She and Jackson want the new mosque to provide Spanish-speaking Panamanians with better access to Islamic teachings. They have provided their students with religious materials that have been translated from Arabic to English and Spanish.
Jackson said she thinks women have the right to attend the mosque. She has spent most of her life in the United States and is used to being part of a strong core group of Muslim women.
“There’s nothing in Islam that segregates women. Human beings do,” she said.
Being a Muslim woman in Panama can be difficult, especially for those who choose to wear headscarves and long overgarments signifying modesty in Islam.
Panamanian law prohibits discrimination based on religion. Structural Islamophobia, which results in frequent anti-Muslim legislation in the United States, is not visible in Panama to the same degree. In fact, several Muslims told me the Panamanian government does not discriminate against them at all for their religious beliefs, a statement corroborated by various international reports.
Instead, individuals unfamiliar with Islamic customs violate religious boundaries out of ignorance. Women who are more visible as Muslim bear the brunt of these aggressions.
While Bell-Munajj was running an errand at the bank recently, a guard asked her to remove her headscarf. She refused, since Islam prohibits women from baring their heads in public. “I told him, ‘Take off my scarf? No!’ And I just kept stepping.”
Others reported trouble getting high-level jobs in the government or banks unless they remove their headscarves.
Despite the clear drawbacks, being recognizable as Muslim is also a source of pride and connection for many women. At Al Haqq’s inauguration in November, I was one of few not wearing a headscarf until Jackson lent me a white cotton cloth to drape over my hair and chest.
Bell-Munajj said she enjoys the visibility. While she was shopping at the fish market in Panama City, a West Indian man parking his car called out to her with the Muslim greeting of peace: “Assalam Alaykum.” She hopes Al Haqq will draw people like him from the margins into a larger community.
Though Islam in Panama has a different history and context than in the United States, I saw my parents in some of the older black Panamanian converts. Many spent time in the United States during the formative social justice movements of the 60s and 70s, first becoming attracted to the politics of the Nation of Islam before moving toward mainstream Sunni Islam.
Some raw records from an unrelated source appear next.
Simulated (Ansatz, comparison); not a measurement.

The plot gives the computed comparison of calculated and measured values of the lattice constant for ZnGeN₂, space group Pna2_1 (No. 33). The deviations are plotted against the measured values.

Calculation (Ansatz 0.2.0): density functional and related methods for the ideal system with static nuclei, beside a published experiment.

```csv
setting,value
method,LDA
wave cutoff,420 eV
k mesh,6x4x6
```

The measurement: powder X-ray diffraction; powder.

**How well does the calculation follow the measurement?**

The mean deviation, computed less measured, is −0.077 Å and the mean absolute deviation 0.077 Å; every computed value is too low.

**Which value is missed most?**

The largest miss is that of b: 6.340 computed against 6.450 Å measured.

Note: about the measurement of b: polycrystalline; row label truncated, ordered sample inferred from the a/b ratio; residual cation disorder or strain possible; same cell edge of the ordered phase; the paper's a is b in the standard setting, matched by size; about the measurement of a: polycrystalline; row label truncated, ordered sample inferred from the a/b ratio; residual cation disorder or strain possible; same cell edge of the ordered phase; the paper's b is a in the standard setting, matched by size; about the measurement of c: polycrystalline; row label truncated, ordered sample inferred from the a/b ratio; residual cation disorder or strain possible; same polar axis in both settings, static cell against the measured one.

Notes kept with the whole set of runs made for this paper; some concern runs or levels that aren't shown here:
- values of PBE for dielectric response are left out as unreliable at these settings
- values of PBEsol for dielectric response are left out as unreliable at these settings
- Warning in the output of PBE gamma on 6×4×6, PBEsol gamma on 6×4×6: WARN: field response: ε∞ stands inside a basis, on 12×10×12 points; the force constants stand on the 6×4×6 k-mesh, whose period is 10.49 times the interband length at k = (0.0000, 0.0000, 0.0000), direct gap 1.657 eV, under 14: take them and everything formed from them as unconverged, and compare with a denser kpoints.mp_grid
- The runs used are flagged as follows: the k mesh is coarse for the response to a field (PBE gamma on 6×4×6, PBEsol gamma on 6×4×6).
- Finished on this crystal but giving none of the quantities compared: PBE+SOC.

Abdul Kabir Malik is one of these converts. In the 1970s, Malik began holding Islamic classes out of his barbershop in Calidonia, a predominately black neighborhood in Panama City. He was one of the first Panamanian Islamic leaders in the country, and continued to teach for more than forty years until he had to sell the shop last year.
We met in a small mosque he runs in Panama City, belonging to the Shi’a sect of Islam. Few people attend its regular Thursday prayer services. Less than one percent of Muslims in Panama are Shi’a, according to a 2009 international report.
He is unhappy that the women are opening Al Haqq, instead of joining his mosque, because he believes it goes against religious teachings. “Islamic culture says that when men are around, women should support them.”
(Khadija Jackson counters that this interpretation of Islam is incorrect, that women are required to support their husbands but are encouraged to educate themselves and others.)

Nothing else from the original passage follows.